Excitement and apprehension: Canada and the UNDRIP

This week’s writer is Miriam Sainnawap, co-coordinator of MCC Canada’s Indigenous Neighbours program.  She is from Kingfisher Lake First Nation in Treaty 9 territory (northwestern Ontario).

In May, I attended one of the most highly attended meetings at United Nations in New York City. The Permanent Forum on Indigenous Issues (15th session) is where Indigenous peoples worldwide gather to build solidarity and form alliances with other Indigenous peoples and organizations, and to bring the concerns confronting their communities to the UN.
UNDRIP 2“We are now a full supporter of the declaration, without qualification,” Carolyn Bennett, Minister of Indigenous and Northern Affairs Canada said, on behalf of the Government of Canada. Her announcement indicated that Canada will fully adopt the United Nations of Declaration on Rights of Indigenous Peoples (UNDRIP).

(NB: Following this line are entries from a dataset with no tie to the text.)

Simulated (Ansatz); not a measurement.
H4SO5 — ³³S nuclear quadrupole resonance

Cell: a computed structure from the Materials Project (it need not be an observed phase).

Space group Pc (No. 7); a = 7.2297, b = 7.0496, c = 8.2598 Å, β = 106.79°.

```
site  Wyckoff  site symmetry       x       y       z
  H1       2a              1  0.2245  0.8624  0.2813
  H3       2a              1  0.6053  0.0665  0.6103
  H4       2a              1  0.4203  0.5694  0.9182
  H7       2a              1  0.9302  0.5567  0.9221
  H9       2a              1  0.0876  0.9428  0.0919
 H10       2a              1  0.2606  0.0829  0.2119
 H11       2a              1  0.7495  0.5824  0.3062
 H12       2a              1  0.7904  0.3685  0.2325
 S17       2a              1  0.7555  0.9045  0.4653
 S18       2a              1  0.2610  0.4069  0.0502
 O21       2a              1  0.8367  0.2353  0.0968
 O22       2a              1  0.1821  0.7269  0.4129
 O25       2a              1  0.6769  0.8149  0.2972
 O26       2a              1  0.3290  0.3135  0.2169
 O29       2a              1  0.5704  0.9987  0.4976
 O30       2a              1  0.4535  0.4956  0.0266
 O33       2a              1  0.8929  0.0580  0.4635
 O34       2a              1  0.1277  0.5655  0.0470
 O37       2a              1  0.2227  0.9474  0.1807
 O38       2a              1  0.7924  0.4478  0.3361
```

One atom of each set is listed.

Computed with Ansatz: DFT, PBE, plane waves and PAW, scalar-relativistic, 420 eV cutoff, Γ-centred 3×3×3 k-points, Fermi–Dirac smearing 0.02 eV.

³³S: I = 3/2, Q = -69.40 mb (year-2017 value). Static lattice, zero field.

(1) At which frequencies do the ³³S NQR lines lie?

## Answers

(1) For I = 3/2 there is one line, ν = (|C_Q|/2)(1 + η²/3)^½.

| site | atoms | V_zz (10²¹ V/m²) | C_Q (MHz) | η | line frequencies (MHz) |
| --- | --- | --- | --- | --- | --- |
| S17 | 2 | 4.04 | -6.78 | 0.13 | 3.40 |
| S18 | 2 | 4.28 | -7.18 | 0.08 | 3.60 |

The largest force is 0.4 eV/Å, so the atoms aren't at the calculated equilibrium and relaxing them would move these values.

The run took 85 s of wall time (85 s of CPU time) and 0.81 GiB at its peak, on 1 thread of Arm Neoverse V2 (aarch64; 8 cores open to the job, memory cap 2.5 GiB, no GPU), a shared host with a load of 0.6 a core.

Canada’s previous government had endorsed the declaration in 2010 and named it as an aspirational document, but had maintained some significant objections. With Bennett’s announcement, those objections were lifted.

As I stood up for the standing ovation in a conference room, I was filled with mixed emotions of excitement and apprehension. I was excited that finally Canada is taking this meaningful and important step forward with Indigenous peoples. I was also apprehensive as to whether Canada will actually do what is needed for full implementation.

While the Declaration addresses the complex issues of Indigenous rights in Canada, it is more helpful to understand the UNDRIP is a substantial document with 46 articles addressed in principles with short details.

The Declaration aims to protect and support the rights of Indigenous peoples to self-determination, language, culture and economic development, among other things.  It was developed over a 25-year by a working group of Indigenous people from around the world.

Jingle dancer
Jingle dancer Sherry Starr memorializes the children who died in Indian Residential Schools at a mass blanket exercise, Winnipeg, June 4, 2016.  Photo credit/Alison Ralph

The adoption of UNDRIP is an important symbolic gesture, requiring a major commitment to policy changes and laws, but adherence to the Declaration will unlikely lead to real change on the ground, unless there is full participation and partnership with Indigenous peoples.

Bennett indicated that the implementation process would follow in accordance with Section 35 of the Constitution, would recognize and affirm the existing Aboriginal and Treaty rights, and would commit the Crown to its duty to consult with Indigenous peoples. In other words, the Declaration will align itself with Canadian law, because the document is not legally binding and not enforceable in its application.

My anticipation remains in how the Declaration will be implemented. It is critically important for the government to engage in careful conversation and consultation with Indigenous peoples.

Let’s ensure the government holds to its public commitment to work with Indigenous peoples. It is a step and only the beginning.